The Irish government’s decision to reverse the increase in the state pension age from 66 to 67, effective 1 January 2021, has firmly put the topic of retirement planning back on the agenda. The Irish government had come under pressure from various sources to review the planned increase in the state pension age and have opted to establish a pensions commission. The government will consider the commission’s report “in due course.”


The state pension needs to adapt to a future in which one in five young professionals may live to be 100, and where there will ultimately be only two workers to support each of them in retirement. The Irish state pension, payable from age 66, is EUR 12,911.60, which is well below the average Irish industrial wage. Private pension funding is vital to supplement the state benefit. The government recognizes the need for private pension funding and there have been many initiatives through the years, which started with the establishment of the Pensions Authority. The Pensions Authority is a statutory body set up under the Pensions Act, 1990, to supervise compliance with the Pensions Act by trustees of occupational pension plans and Personal Retirement Savings Account (PRSA) providers.

Occupational pension plans

Occupational pension plans, offered by employers as a traditional means of retirement savings, generally include employer and employee contributions and are offered either as:

  1. Defined benefit: Salary and service calculation used to determine retirement benefits
  2. Defined contribution: Retirement fund dependent on contributions plus investment return less charges

Personal Retirement Savings accounts (PRSA)

Established in 2002 by the Irish government, a PRSA is a retirement savings mechanism option that must be offered to employees by an employer who does not provide an occupational pension plan. Neither contributions by the employer nor employee are required. This remains the only requirement for employers to date.

Despite the initiatives, only half of all private sector workers are currently contributing to an occupational or private pension.


“Irish occupational pensions are about to undergo the most significant changes in at least a generation”

 – Pensions Authority, 12 August 2020

Institutions for Occupational Retirement Provision, or IORP II, is an EU Directive first published in December 2016 that is expected to be transposed into Irish law by 31 December 2020. The overall goals of IORP II are to greatly enhance scheme governance and the consumer protection of pensioners, members and future members. It aims to achieve this through a range of new requirements concerning governance, management standards in schemes, safekeeping of assets and the need for clear and relevant information to members. It also provides for greater supervisory powers for the effective oversight of occupational pensions. The operating cost of operating an occupational pension plan may increase for the employer due to enhanced standards and governance.

Proposed mandatory automatic enrollment

The Irish government has again reiterated its commitment to introduce an automatic enrollment scheme. Under the proposed system, current and new employees aged 23 to 60 who are not already paying into a private pension will be automatically enrolled in a pension scheme where their earnings exceed EUR 20,000 per annum, with no waiting period. Those in that age category earning below EUR 20,000 per annum will have the option to join voluntarily.
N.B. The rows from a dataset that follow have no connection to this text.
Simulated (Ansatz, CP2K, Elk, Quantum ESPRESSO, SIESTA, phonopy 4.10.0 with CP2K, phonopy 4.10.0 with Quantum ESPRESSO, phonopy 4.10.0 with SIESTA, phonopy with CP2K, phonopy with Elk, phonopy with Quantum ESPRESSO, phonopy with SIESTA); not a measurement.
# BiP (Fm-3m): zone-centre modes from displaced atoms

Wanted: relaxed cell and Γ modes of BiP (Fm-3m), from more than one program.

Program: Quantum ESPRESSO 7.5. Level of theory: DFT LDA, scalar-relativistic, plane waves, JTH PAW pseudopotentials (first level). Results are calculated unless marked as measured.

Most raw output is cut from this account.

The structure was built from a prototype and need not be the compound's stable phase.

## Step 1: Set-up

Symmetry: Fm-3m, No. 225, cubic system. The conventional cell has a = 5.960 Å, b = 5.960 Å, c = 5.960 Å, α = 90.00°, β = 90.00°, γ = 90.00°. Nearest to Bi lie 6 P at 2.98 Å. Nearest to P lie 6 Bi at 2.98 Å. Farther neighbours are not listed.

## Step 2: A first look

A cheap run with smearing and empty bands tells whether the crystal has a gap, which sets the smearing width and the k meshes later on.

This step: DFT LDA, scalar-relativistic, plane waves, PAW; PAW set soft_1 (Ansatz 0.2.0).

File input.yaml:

Contributions into the system will be made by both workers and employers and the state will top-up contributions. The minimum employee contribution rate is 1.5% of gross earnings with a 1.5% increase every three years until it reaches 6% of gross earnings. Employers will be required to match employee contributions capped at an earning threshold of EUR 75,000.

Opt-out policies

Employees will be able to opt out after a six-month window starting at the beginning of the seventh month until the end of the eighth month. Additional opt-out windows would be available six months after each contribution increase. If members decide to opt out, they will be automatically re-enrolled after three years with new opt-out windows. Refund of personal contributions paid during the opt-out window will be paid to members who opt out.

Employees who change jobs will have their contributions fund transferred to their new employer. Fund management charges will be capped at 0.5% of the funds available. Workers with preexisting personal or occupational pension arrangements will be able to retain those arrangements. In addition, a Central Processing Authority (CPA) will be established to approve providers and collect and distribute contributions.

The auto-enrollment scheme has been earmarked for 2022, but the pension industry believes this to be ambitious and implementation is not expected until 2025 at the earliest. Some concerns exist such as:

  • Determining the state contribution rate
  • Determining contribution level adequacy
  • Reviewing the status of death benefits within this structure
  • Defining the operations of the Central Processing Authority (CPA)
  • Determining and setting minimum standards imposed on existing schemes

In this ever-changing pension landscape combined with increasing requests to work beyond normal retirement age, the onus is on all stakeholders to promote higher levels of pension benefit adequacy; to offer employees access to higher quality pension and investment solutions, enhanced support, education and flexibility both before and at retirement age; and to enable those employees to make sound decisions that support their evolving retirement needs. Employers, trustees and members who start planning now will be well-placed to navigate confidently through this changing environment.